Analyst · Gabelli Asset Management

Let me take a step back to the -- a tower is really 3 sections, 3 to 5. but most of what we're producing now is a 3-section tower. So...

Elizabeth Murphy Lilly - Gabelli Funds, LLC

Analyst · Gabelli Asset Management

Okay. So to the extent that the section production is lower then that's going to make the Tower production lower, right? Because you put 3 sections together to make a tower.

Stephanie K. Kushner

Analyst · Gabelli Asset Management

Yes, typically, it's going to be the same relationship. I think one of the clarifications I was making was that year-to-year, the 2 didn't move in sync because we had last year some 5-section towers that we don't have now.
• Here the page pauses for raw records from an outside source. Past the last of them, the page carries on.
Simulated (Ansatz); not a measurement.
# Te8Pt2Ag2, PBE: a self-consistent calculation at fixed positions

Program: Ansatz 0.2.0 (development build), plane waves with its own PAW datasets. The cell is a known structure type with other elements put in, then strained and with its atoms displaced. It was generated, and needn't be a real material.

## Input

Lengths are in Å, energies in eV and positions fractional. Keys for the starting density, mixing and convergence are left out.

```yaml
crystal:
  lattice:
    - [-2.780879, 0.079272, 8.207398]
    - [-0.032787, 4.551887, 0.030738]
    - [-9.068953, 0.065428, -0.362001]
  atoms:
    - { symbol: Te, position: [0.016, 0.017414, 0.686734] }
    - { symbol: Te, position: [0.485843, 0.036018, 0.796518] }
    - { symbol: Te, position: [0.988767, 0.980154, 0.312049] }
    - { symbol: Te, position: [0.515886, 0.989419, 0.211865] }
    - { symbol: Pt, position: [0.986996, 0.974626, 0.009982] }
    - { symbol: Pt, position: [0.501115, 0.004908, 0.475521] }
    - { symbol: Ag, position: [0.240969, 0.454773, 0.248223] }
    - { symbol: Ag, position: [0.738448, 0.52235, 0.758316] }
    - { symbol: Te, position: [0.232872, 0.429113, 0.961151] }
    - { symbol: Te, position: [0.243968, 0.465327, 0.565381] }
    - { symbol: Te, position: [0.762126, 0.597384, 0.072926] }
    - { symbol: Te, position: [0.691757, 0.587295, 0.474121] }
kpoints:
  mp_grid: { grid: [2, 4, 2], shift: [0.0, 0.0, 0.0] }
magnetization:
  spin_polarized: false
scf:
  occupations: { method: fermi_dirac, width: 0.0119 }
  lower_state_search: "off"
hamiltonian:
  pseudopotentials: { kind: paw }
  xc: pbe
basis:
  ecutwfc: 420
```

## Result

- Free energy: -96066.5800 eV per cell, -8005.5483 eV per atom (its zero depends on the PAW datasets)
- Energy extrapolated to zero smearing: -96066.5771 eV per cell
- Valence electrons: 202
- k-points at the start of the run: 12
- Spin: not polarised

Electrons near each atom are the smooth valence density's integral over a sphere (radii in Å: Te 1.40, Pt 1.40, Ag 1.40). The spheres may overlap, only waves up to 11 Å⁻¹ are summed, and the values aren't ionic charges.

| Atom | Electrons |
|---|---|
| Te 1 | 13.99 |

Elizabeth Murphy Lilly - Gabelli Funds, LLC

Analyst · Gabelli Asset Management

Okay. So if going forward, will we see -- just so I can understand this. Well, when you talk about section demand or section orders, that in essence, is going to be a sense of how strong tower orders are? Right. Okay.

Stephanie K. Kushner

Analyst · Gabelli Asset Management

So if we're going to produce 500 towers next year, which is our objective, it's going to be 1,500 sections.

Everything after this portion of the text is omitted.